Buyers flee as oil slumps

Heading into the close, the FTSE 100 is firmly in the red, potentially on course for the lowest close since late 2012.

US traders
Source: Bloomberg

Today’s gains for London lasted barely thirty minutes, as selling, driven heavily by oil prices, put markets back in the red. It seems that fundamentals have been unceremoniously dumped in favour of a constant watch on the oil price, with this metric determining whether stock markets rise or fall.

Weak retail sales provided little optimism for investors, as while this cuts back on the chances of another US rate increase this year, it doesn’t bode well for the overall economy – consumers are supposed to be enjoying the benefit of falling fuel prices, but if this isn’t filtering through then the last vaguely positive impact from the ongoing oil rout appears to have disappeared.

Much of the  damage today in London has been wrought by miners, who have sold off a day after surging; what is becoming clear is that every ‘up’ day for their share prices is the cue for more embattled investors to sell, providing yet more downward pressure.

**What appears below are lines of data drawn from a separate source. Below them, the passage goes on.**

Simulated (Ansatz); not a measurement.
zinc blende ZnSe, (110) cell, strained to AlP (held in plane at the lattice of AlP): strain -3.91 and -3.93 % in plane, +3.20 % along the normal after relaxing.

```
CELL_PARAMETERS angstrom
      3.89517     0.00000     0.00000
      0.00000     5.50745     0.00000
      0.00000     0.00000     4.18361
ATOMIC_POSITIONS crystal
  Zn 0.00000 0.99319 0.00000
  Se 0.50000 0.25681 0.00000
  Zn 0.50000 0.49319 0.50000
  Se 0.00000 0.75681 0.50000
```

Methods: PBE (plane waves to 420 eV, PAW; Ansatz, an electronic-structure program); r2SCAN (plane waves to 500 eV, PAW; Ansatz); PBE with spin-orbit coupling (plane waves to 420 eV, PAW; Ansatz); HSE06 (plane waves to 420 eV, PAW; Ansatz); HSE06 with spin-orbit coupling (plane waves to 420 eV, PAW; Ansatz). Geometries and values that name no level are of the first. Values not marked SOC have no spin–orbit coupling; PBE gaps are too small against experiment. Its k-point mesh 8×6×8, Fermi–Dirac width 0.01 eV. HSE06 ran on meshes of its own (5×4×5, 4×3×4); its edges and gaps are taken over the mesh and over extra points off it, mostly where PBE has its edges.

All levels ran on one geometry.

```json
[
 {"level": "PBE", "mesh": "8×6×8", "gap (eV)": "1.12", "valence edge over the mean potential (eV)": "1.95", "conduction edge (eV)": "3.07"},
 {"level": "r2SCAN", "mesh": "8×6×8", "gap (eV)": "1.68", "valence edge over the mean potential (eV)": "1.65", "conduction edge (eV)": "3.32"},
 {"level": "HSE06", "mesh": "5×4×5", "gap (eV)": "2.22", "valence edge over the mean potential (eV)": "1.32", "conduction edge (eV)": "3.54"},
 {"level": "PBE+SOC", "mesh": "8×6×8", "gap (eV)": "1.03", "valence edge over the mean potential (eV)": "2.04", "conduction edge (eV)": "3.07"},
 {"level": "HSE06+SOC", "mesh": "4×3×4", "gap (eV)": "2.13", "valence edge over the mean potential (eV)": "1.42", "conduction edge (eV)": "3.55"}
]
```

Looking ahead to next week, we can expect more earnings figures from the US, including the giants of Netflix and Goldman Sachs. Citigroup failed to excite today, with the stock down 5% as international concerns spooked investors. In the coming climate of uncertainty, those banks with a bigger US focus will likely prosper while their internationally-focused peers fall. Central bank meetings in the eurozone and Canada will also be key, with the latter potentially weighing up a cut to rates to help offset the carnage in crude.